Its hard to know where to start. If you have brown skin and have been just about anywhere you will know why. Its different for everyone abroad and for everyone abroad the interactions you have may be better or worse depending on those taboo topics like your gender, the gender of the people you date, your religion, the color of your hair, skin, and eyes.
I have brown skin, brown hair, and brown eyes. A monochromatic depiction of a half white half black American. And in America this has its pros and cons. I am somehow both integrated by both white people and black and yet fully accepted by neither. I am targeted by the extreme stereotypes of both races yet am a prime candidate to overcome them and prove the agent group wrong. At face value, I have a seemingly ambiguous ethnic origin and this makes me both exotic but also foreign. The list goes on. But the fact is that these are realities I have recognized and learned to accept over the course of twenty years. These are the realities that I have come to understand and what I understand is this: I look different. And I'm okay with that.
Being abroad every individual regardless of background must re-confront themselves, their thoughts, their opinions, their beliefs. I have spent nearly a third of my life abroad, and so assumed that after five years of childhood in Mali, a year of living in Egypt during the Revolution, three months in Jordan, back to Cairo and topped off by a short summer in Germany, Paris would be a cultural-adaptivity joyride--a breeze. This has not been the case.
An evening spent with an unfortunate group has strained the limits of my tolerance and has me edging towards an unfair prejudice against French people. I hope to let it pass, in the same way that I hope others forgive and forget their perceptions of Americans when they meet me. However, the inexcusable conversation, in brief:
My friend and I are standing outside of a bar in a large group of French kids, about our age. We came with three boys. They introduce us to their friends. One of them asks me what nationality I am. I respond American. He looks at me as if I have just slapped him in the face and asks again. Again, I answer American, this time adding that if he would like to know my ethnic background, he should ask. He doesn't seem to understand the difference between the two, despite speaking perfect, unaccented American, but to humor me asks my ethnic background. I say half black half white. Again, I receive another stare of disapproval and disbelief. He tells me that I cannot possibly be American. I tell him that both of my parents are American. He calls me a liar. My friend attempts to divert the conversation but at this point all seven sets of eyes are on me. The boy asks where my parents parents are from and then their parents. All American, I respond. His friend steps in and says frankly, "She's American. Half n***er." I tell him I don't use that word and that in America a lot of people would find it offensive, especially when used by someone they don't know. The conversation devolves to him explaining that he is one quarter black American and he lived for 2 months in Chicago, so its OK. I tell him that's fine if he wants to use it in his own friend group but that I find it offensive, so he shouldn't use it around me. I then am attacked on all fronts by 5 white French boys and one one-quarter black American, three-quarter white French boy all who attempt to convince me that I am wrong and they are right and that I shouldn't find the word offensive. This lasted all of five minutes, because at that point I realized I was arguing with walls, and dumb ones at that. So I leave.

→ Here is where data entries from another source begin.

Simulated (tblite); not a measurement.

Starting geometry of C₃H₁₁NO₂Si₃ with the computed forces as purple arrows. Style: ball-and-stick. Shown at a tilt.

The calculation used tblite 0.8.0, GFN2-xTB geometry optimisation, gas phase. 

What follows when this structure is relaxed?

I understand that these experiences can happen anywhere, and that being abroad I should expect to encounter these types of things. I just can't help but wonder how and why a group of well educated, young, progressive French people can't seem to exhibit any type of tolerance whatsoever, nor form any semblance of a coherent argument in the presence of disagreement. This is the most thick-skulled and rude I've ever seen, and I have been places opened my eyes and really truly seen.
And I'm disappointed. And will try to be optimistic. Tomorrow. But in all of the places I've been and all of the people I've met and gotten to know and enjoyed knowing, I am content for now to say that I like French people the least.